WatchCub is service availability and performance monitoring system. It provides extensible framework for creating cost-effective performance monitoring and problem escalation systems.
The main goals in design of this system are:
- availability and performance real time monitoring
- performace evaluating is mimic of real-life situations
- fully independent monitoring, escalating, reporting and visualization systems.
- collect and correlate results from several monitors in order to avoid false alarms from failed sensor.
- flexible threshold definition allow skipping of temp anomalies and alarm only on real threat.
- XML configuration, supporting pattern-based test configuration with inheritance and param overwriting.
- scalable architecture up to tens of thousands of monitoring points.

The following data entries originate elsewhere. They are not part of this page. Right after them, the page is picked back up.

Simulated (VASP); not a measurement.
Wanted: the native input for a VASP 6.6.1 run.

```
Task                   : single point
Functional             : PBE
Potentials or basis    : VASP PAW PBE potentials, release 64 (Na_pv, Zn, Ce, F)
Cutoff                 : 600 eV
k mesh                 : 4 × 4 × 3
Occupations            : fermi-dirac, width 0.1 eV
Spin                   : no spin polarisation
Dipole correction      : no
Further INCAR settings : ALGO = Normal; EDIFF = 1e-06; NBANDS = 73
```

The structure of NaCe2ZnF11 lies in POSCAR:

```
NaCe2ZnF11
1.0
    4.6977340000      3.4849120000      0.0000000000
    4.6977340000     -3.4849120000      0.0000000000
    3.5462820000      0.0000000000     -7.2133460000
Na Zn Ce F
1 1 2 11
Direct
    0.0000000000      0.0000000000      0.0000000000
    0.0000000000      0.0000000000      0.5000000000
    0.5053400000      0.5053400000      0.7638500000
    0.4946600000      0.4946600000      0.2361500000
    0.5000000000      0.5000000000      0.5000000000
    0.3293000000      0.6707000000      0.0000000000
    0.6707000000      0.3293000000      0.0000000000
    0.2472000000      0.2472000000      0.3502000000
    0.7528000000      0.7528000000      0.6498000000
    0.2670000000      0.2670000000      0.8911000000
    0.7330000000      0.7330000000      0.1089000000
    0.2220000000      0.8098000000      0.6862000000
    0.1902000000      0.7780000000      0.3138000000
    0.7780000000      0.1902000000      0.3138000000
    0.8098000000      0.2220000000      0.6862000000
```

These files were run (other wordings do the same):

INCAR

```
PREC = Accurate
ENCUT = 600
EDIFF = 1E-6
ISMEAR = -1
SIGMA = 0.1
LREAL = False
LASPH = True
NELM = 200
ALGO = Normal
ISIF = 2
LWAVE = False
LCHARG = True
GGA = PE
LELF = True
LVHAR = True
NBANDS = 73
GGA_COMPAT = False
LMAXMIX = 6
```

- multi-threaded test execution framework, giving full independance of every plugin/test
- asynchronus (state-machine) test design, allowing running of multiple concurrent test with small CPU overhead.
- easy development of new monitoring plug-ins using Perl or C
- dependency in tests (won't run http tests when the port 80 is down)
- allow attaching a remote probes for tests like CPU load, mem usage, etc that can't be performed remotly.
- agregation and consolidation will optimize data storage
- don't add extra load on monitored service and network infrastrcure
The system contains the following components:
- monitoring plug-ins and corresponding probes (responsible for execution of the tests and providing the results)
- execution framework (responsible for running the plug-ins and checking the dependencies and collect/store the results)
- escalation system (responsible for detecting of troubles/anomalies and escalating the notification)
- reporting system (generating configurable reports based on the collected data, sent by email/web)
- visualization system (provide live/configurable view on collected results over the web)